On November 20, 2017, I won Canada's largest literary prize, the Scotiabank Giller Prize, for my novel, Bellevue Square. It came with a whopping $100,000 Canadian dollars, an amount of money most professional writers would be lucky to earn from their writing in five years. I had a similar figure in debt, and just as 2016's winner André Alexis joked, winning the prize got me back to even. It's an incredible feeling to pay off your debt! Increased book sales and my value to my publisher will help keep me going for a period I don't usually have the luxury of imagining. All this is up to the prize.
I'm the twenty-fifth winner of the Giller (after in 2000, 2 winners took the honour). I'm in hallowed company, company I hope I earn my place in. I know or have known almost all of the winners who have won this prize. They were first my idols, then my teachers, then my friends. And then members of my own cohort began to win it. To be counted among these fellows is something that every fiction writer in the country has wondered about or hoped for. I'm proud and glad to be part of the history of the prize as it goes into its twenty-fifth year.
This year's nominees will spend a lot of time together, doing readings and appearances in Canada, New York, and London, as part of the Scotiabank Giller Prize's Between the Pages tour. If that group is anything like the one I was in, they'll form a quick bond over the excitement as well as the surreality of being treated so well by the Giller team and Scotiabank! It was wonderful to meet readers all over the country, and to read to packed houses everywhere. A year later, I am still in touch with my fellow nominees. That would have been true no matter who won, because by the time the tour was done, we were all friends.
The Scotiabank Giller Prize bought me time in which to work and plan how to stay afloat beyond the usual month or two. Writers, compassing the ones who do nothing else for a living as well as the ones who have another job, are generally poor. It's not just an occupational hazard, it's a job description. It's always been hard to make a living as an artist, or to make art while depending on a job to stay afloat. If it matters enough, people will figure out ways to cobble a life together, a life that often includes poverty and recovering from it. The writing life is a series of emotional, reputational, social, and financial roller coasters. But if I'd known all of this at the age of twenty, I'd still want to do it.

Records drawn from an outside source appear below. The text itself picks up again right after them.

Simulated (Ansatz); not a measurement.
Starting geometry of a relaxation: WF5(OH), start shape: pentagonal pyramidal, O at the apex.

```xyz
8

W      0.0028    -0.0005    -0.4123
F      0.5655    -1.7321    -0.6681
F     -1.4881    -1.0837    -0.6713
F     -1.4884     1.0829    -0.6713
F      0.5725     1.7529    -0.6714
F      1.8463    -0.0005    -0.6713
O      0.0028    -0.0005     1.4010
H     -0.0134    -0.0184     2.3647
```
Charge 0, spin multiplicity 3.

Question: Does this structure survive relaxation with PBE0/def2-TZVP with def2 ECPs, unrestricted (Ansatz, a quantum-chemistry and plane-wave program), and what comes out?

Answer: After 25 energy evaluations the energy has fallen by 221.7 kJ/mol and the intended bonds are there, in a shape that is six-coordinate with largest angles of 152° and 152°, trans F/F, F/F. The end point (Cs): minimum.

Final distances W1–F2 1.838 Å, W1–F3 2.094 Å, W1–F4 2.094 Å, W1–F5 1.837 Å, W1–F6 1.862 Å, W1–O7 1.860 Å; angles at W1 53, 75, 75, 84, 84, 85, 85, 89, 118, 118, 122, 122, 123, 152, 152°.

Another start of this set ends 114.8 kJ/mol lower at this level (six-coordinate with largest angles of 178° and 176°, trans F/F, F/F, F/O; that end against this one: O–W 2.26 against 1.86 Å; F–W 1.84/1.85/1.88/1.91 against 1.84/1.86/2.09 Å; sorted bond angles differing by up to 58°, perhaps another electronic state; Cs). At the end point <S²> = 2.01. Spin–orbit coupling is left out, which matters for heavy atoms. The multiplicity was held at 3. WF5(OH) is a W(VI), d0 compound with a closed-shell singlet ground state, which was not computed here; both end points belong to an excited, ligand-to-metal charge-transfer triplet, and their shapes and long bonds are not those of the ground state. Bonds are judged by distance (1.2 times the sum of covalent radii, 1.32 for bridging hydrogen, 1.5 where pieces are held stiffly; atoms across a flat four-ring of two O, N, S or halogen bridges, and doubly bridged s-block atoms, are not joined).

Bellevue Square is my sixteenth book. I've been fortunate in my career to catch an updraft here and there, receive a grant, get a good writing or editing gig. I crazy-quilt my life, like a lot of writers do, and over time, I've developed a talent for living close to the bone, skimming zero but never getting to it. My friends and family give each other strength and we help each other out. Prizes are a small part of the writing landscape, if only because so few writers benefit from them. Otherwise books have short shelf-lives and long destinies and the humans who get to write them are lucky people, no matter the cost or the benefit.